Don't Cry Dada
It's like a Chinese, consumer-oriented reboot of The Wild One. Rival electric bike gangs infest the cities, hell-bent on delivering people's all-important breakfast bananas and eyebrow combs in record time. Their test-buzzer scooter horns fill the air and disturb the peace.
Their bosses won't have it any other way. Just as with ecommerce, more than a decade ago, the delivery racket wars are wars of attrition. Which company can take the thousand cuts, bleed a Yangtze river of cash flow, and still be standing?
JD spinoff Dada is donating more than a pint to the cause. Despite home delivery being the new normal, and revenues of almost $300m in Q1 2021, from both express parcel and grocery delivery, Dada still realized a $110m net loss. That revenue isn't going to biker health care, unsocialistically, but rather massive marketing budgets and rising operational costs.

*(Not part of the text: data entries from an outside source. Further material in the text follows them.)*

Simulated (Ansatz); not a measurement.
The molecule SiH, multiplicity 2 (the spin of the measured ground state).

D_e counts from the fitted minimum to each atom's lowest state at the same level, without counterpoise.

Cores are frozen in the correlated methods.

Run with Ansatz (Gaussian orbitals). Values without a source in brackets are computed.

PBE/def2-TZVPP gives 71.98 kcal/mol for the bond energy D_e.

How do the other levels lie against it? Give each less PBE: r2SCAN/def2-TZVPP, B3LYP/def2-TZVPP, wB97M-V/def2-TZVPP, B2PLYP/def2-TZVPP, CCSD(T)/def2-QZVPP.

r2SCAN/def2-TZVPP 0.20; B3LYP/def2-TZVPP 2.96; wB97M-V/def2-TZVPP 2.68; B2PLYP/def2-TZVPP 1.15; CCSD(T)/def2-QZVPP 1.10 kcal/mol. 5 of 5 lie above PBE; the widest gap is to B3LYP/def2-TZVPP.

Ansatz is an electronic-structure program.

"Having a heavyweight strategic investor like JD is great, but no longer enough," says Jimmie Jeremejev. "Especially since Dada is tackling both parcel and grocery delivery. You have companies coming out with new tech-enabled business models that will gain market share the old-fashioned way, better service. Take Miss Fresh, for example: algorithm-based distribution to mini-warehouses that can be set up cheaply from Tier 1 to "Tier 88 cities"."